Dáil debates
Wednesday, 10 July 2024
Courts, Civil Law, Criminal Law and Superannuation (Miscellaneous Provisions) Bill 2024: Committee and Remaining Stages
5:35 pm
Brendan Howlin (Wexford, Labour) | Oireachtas source
As I said, this is a hotchpotch of a Bill because it deals with everything from broadcasting, to the Department of public expenditure with regard to pensions, to revocation of citizenship under the 1956 Act. Some things are proper to an end-of-term miscellaneous provisions discussion, things that we all agree should be done, and there will not be any suitable vehicle coming through.

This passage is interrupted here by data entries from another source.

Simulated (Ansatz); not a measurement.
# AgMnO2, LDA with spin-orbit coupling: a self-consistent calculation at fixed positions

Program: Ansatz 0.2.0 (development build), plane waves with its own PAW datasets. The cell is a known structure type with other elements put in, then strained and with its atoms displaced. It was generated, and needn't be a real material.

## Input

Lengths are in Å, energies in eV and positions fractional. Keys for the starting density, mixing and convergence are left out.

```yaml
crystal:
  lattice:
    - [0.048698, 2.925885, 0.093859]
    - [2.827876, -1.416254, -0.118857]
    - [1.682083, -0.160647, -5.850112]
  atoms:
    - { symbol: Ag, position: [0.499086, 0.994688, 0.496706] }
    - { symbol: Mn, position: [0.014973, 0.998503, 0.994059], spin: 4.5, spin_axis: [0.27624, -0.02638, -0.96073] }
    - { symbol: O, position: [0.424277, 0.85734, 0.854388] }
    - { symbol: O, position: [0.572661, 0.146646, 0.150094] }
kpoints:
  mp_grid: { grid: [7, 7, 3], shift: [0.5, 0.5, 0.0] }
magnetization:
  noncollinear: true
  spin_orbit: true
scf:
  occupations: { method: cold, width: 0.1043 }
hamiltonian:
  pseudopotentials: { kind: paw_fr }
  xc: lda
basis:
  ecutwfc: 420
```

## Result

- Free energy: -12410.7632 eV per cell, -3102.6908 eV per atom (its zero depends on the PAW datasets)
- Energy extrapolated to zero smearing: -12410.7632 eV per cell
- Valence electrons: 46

However, in truth, dealing with a Supreme Court decision - as Deputy Pringle has rightly said - that occurred in October 2020 by way of an amendment that was published a matter of days ago to a vehicle that has to be recommitted to Committee Stage, is really not a proper way of doing legislation.
In my time here, legislation was taken carefully. I disagree with some Deputies who have said there is always a rush at Christmas and in July. There are things but it is unusual for something new and fundamental to be introduced in legislation at this late stage. In this case, it is something that external bodies such as the Irish Human Rights and Equality Commission and others have strong views on, but they are not allowed to be heard. In normal circumstances, this should be a stand-alone proposal. Anybody who wanted to make submissions to us should have been heard in committee. There should have been pre-legislative scrutiny.
There is obviously no urgency about this because it has not been done for almost four years, so the notion that it has to be done tonight is fanciful, to be honest. I do not think anybody could disagree with that. The Department wanted to do something. I do not know whether there is a political imperative such that the Department felt it should do something about revoking people's citizenship and that it would make it look good in the context of a different political environment and a growing view of certain classes of citizens. I think that might explain it. I hope not but I am struggling to find a reason that something as fundamental as this would appear as an amendment at this late stage of a generalised round-up Bill, which does certain things that we normally all agree should be done in a miscellaneous provisions Bill. This is a general vehicle that enables such things to be done, but this measure does not fall into that category. That is why I disagree with Deputy O'Callaghan when he says there is now an imperative for us to do this because we must respond to the Supreme Court. We are very late in the day in getting a sense of responding urgently to the Supreme Court on this matter. I fear that we are not doing it well. I would have liked to have the time to think it through.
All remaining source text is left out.